The SEC’s Crypto Bait And Switch And Investors’ Loss Of $15 Billion
Four years ago this week, Security Exchange Commission’s (SEC) Director of Corporation Finance William Hinman detailed a vision for regulating digital assets. The speech was a bait and switch. It promised the opening of a blockchain revolution, the next chapter in the American innovation success story. In practice, the SEC wants to hammer crypto out of existence. On that fateful day, Hinman said that decentralization of a blockchain ledger, where tokens are being “used to purchase a good or service through the network on which it is created”, could transform a digital asset into a commodity outside the SEC’s purview. He opined that once they became “sufficiently decentralized”, a token and its network could operate without fear of an SEC enforcement action for failing to register like a stock. How wrong he was.
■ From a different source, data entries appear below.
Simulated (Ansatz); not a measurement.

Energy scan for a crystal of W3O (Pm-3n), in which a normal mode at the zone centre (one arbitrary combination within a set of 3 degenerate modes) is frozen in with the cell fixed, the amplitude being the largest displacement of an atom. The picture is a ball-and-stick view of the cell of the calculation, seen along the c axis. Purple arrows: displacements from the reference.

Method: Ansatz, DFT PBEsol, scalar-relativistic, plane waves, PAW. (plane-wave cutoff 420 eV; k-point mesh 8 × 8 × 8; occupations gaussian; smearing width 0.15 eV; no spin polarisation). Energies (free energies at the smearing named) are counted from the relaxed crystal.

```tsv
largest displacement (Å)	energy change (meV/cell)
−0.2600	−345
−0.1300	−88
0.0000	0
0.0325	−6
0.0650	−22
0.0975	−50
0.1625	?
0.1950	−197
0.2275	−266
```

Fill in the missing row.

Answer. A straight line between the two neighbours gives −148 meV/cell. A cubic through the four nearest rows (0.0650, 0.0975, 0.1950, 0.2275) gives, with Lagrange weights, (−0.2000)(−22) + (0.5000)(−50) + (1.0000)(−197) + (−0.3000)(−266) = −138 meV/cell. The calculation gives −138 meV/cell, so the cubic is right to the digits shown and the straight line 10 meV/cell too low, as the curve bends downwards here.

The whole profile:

Decentralization was the goal from the beginning
Everyone who participated in launching the first blockchain ledgers like Bitcoin, XRP and Ethereum, understood that decentralization was the point. Blockchain technology was developed to remove friction from the economy and enhance the power of peer-to-peer activity. Bitcoin developed the idea of a currency to trade or store value without bankers involved. XRP became a bridge token for clearing and settling cross-border cash payments without intermediaries. Ethereum became a network for carrying out complex peer-to-peer agreements, nicknamed “smart contracts”. The millions of hours in code writing and billions of dollars in investment to build these groundbreaking networks were not meant as get-rich-quick schemes. Rather it was careful engineering to improve the technology of money (think computers over typewriters or email over letters) and to lessen its cost.
Hinman’s speech singled out Bitcoin and Ethereum’s native token ether, and said they are not securities, sending ether’s price through the roof. But all hope ended there, as the SEC took a 180 degree turn from Hinman’s speech and launched a barrage of enforcements contrary to Hinman’s guidance.
The SEC’s Bait and Switch
On his last day in office in December 2020, then SEC chairman Jay Clayton, Hinman’s boss and hiring manager, filed a lawsuit against Ripple, an enterprise software company that sells cross-border payment solutions to banks and uses XRP to settle transfers. The SEC alleged that XRP’s only utility is as an investment contract in Ripple. Further it characterized every sale of XRP by anyone – be it Ripple, some other company using the XRP ledger, or XRP holders who traded it on the secondary markets without knowing anything about Ripple – is an unregistered securities transaction involving Ripple shares. XRP itself is a security, not the way it is packaged and sold. Worse yet, the SEC made the mindboggling allegation that everyone should have known XRP was a security since 2013 when its network debuted. (That would include Hinman and all the SEC staffers who helped him write his 2018 speech, one would presume.)
The enforcement action against Ripple is the opposite of what Hinman said. XRP was devised to be a decentralized network from inception, and Ripple controlled less than 5% of the nodes on the network’s consensus protocol when it was sued. Furthermore, the suit contradicts the core logic of Hinman’s speech, that tokens themselves are not securities, but the way in which they are packaged and sold can create securities transactions. In the Ripple case, the SEC indicts XRP and all who trade it, even if they are buying groceries or gasoline with it in a transaction having nothing to do with Ripple.